Several trainers who had led their horses to the water but found they could not have them run, were mightily distressed by the day. There were calls for a change in the management team, which, in more rustic parlance, was a request to see heads in a wicker basket.
There had been precipitation at the Midlands track on Sunday and then again yesterday morning, and such became the saturation on the paddock bend that a deputation of jockeys decided they would not be risking their necks on the surface.
"There's no question it's not safe," Tony Culhane reported. "If you met it wrong you could be in serious trouble."
That was the cue for a conga of disgruntled trainers to emerge, including Nick Littmoden, who praised the course management with the word "incompetence". "You don't mind losing the occasional meeting to frost," Littmoden said, "but to lose it to rain is an insult to everyone's intelligence. They were trying to sort the problem by dragging sodden sand across the track to throw on more sodden sand. All that was going to produce was a bloody mess, which is what it did. A decent management team needs to be put in place, because there clearly isn't one there at the moment."
Littmoden's call is to fine tracks which abandon late and to introduce compensation packages for those who have embarked on their journeys to cancelled meetings. In fellow trainer Patrick Haslam he has a keen seconder. Haslam said: "It's outrageously bad management that they couldn't deal with the situation. I would be interested to know at what stage they realised they had a problem, and what preparations if any were made on Sunday to prevent this happening. I am sure that Sunday has a part to play in this. My lads travelled down on the Sunday and spent last night in Wolverhampton, and all for nothing. I shall be demanding full compensation."
James Given, who turned the wagons round to his stables at Gainsborough in Lincolnshire, added: "It does beggar belief in this day and age that Wolverhampton have done everything they possibly could and they get caught out like that."
The leaves on the tracks material came from general manager David Roberts, who said the question of compensation was one for the directors of the Arena Leisure plc, which owns the racecourse. "People think of snow and frost as weather extremes, but rain can be just as big a problem and this is not the first time we've seen that," Roberts said. "It's the pace at which the rain comes, allied to the amount of moisture already in the ground."
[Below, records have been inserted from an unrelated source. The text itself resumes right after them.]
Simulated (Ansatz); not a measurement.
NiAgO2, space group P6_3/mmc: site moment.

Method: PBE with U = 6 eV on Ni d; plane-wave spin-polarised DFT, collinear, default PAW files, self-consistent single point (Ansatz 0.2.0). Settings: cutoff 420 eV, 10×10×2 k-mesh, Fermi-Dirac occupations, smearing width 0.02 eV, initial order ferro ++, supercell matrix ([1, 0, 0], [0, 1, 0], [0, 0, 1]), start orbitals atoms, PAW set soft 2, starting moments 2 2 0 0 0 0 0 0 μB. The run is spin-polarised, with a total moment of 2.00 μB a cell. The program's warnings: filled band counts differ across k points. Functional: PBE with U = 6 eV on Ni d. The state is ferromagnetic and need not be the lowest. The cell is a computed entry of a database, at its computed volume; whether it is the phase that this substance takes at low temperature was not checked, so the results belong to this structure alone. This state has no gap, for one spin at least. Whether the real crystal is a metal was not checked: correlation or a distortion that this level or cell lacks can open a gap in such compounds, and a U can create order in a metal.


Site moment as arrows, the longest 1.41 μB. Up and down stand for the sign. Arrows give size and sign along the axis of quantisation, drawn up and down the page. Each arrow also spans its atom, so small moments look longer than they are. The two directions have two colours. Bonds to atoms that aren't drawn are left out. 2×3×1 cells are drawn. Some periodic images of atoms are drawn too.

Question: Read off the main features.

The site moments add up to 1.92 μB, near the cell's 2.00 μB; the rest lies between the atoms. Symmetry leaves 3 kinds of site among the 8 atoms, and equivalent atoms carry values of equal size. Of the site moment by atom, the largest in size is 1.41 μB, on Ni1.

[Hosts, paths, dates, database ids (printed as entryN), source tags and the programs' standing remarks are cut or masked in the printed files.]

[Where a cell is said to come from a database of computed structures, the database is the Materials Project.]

Arena's director of racing, Ian Renton, admitted to struggles with the surface at Dunstall Park. "The problem is water," he said. "A very small part of the track has become sloppy. The track has drained as best as it can but it hasn't been able to cope with it."
Arena Leisure, who own Britain's three all-weather courses, admitted they are looking at replacing the Fibresand at the Midlands track with a Polytrack surface. Renton added: "We are well aware that it is not of the same calibre as Lingfield, which is why we are seriously considering looking at replacing the base and the surface there to what we have at Lingfield. We cannot commit ourselves at the moment, but it could happen at quite an early stage."
* Today's Newton Abbot card hinges on a 7am inspection following 16mm of rain yesterday. Rain was forecast overnight.